The Soul: Oil, Wick & Two Flames in a Lamp
“The soul of man is the lamp of G-d” is what the wisest of men, king Shlomo, said. Centuries later, Rabbi Dovber of Lubavitch expounded on this theme and masterfully explained how the various aspects of the lamp – the oil, the wick, the fire and the earthenware lamp itself are the perfect way to describe the various aspects of the Jewish soul.
The wick is the material that the flame consumes and thereby thrives, so that it produce a clean, calm, and productive light;
It corresponds to the body of a Jew and its materialistic drives, emotions, and thoughts. This materialism is to be consumed by the soul, allowing the soul to shine greater and brighter than ever before.
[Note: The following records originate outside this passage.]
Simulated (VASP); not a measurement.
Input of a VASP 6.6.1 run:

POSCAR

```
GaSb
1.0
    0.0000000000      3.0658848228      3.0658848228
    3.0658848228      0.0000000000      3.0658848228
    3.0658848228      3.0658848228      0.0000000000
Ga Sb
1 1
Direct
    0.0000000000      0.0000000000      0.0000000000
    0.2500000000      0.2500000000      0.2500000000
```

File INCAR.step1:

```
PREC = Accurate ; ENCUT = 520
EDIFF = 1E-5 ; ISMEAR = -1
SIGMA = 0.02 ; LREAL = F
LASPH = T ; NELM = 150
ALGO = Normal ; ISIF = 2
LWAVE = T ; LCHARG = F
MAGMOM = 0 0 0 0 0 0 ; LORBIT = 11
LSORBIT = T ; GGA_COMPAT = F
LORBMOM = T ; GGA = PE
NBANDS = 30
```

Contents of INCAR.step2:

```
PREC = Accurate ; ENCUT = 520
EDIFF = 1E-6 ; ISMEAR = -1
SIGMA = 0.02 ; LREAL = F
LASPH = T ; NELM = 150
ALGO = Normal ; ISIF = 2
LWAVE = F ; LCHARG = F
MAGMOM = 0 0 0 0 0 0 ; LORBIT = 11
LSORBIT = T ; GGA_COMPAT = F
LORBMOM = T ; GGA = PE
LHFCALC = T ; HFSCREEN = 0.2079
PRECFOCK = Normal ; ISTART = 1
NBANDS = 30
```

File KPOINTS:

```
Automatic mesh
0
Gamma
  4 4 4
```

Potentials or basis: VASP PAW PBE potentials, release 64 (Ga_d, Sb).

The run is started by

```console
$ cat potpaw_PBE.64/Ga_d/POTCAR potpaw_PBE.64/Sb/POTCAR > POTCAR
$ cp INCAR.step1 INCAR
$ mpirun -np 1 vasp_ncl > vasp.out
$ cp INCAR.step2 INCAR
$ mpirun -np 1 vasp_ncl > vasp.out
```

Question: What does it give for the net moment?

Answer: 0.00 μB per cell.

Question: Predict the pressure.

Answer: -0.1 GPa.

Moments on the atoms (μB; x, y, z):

The oil has a conflicting role. It is what fuels the flame so it be able to consume the wick, but, at the same time, sustains the wick so that it not be consumed too rapidly. Oil is the life-essence of everything and can be extracted from anything, even stones!
It corresponds to the knowledge and recognition of G-d that both the soul and body share. This wisdom is what drives the body and the soul to act contrary to their nature – the soul to not depart from the body and remain in the world, in order that it fulfill its G-dly mission in consuming and transforming the bodily functions that they become holy; and the body, when inspired to get close to G-d, to not be consumed all at once. But rather, to allow a gradual – and sustainable – penetration of holiness into its reality; a healthy consumption.
The “dark fire” is the part of the flame whose mission is to slowly consume and eat away at the wick, the bodily side of our reality.
It corresponds to the part of the soul whose job is to transform the body by talking to and reasoning with it in its own language, and to show it how being close to G-d is not just for the soul, but for the body as well.
The “bright fire” is the part of a candle that shines brightly and radiates light everywhere, as it flickers its way up;
It corresponds to the brighter side of our soul, which feels united and one with its Maker. It shines and illuminates its surroundings with G-dly meaning, while it yearns to soar upward to unite with its divine source.
The lamp is what allows for this fascinating collection of fine materials to function; interestingly, it is made of a material far coarser and unrefined then the flame, the oil, and even the wick, yet it is the only thing that can hold them all together.
It corresponds to the observance of practical mitzvos which allows for the deepest desire of the soul to be expressed – fulfilling G-d’s will beyond a need to reason with it. All the above sublime endeavors of a deep love for G-d, which consumes even our bodily drives, is only achievable in a context of strict observance of physical mitzvos.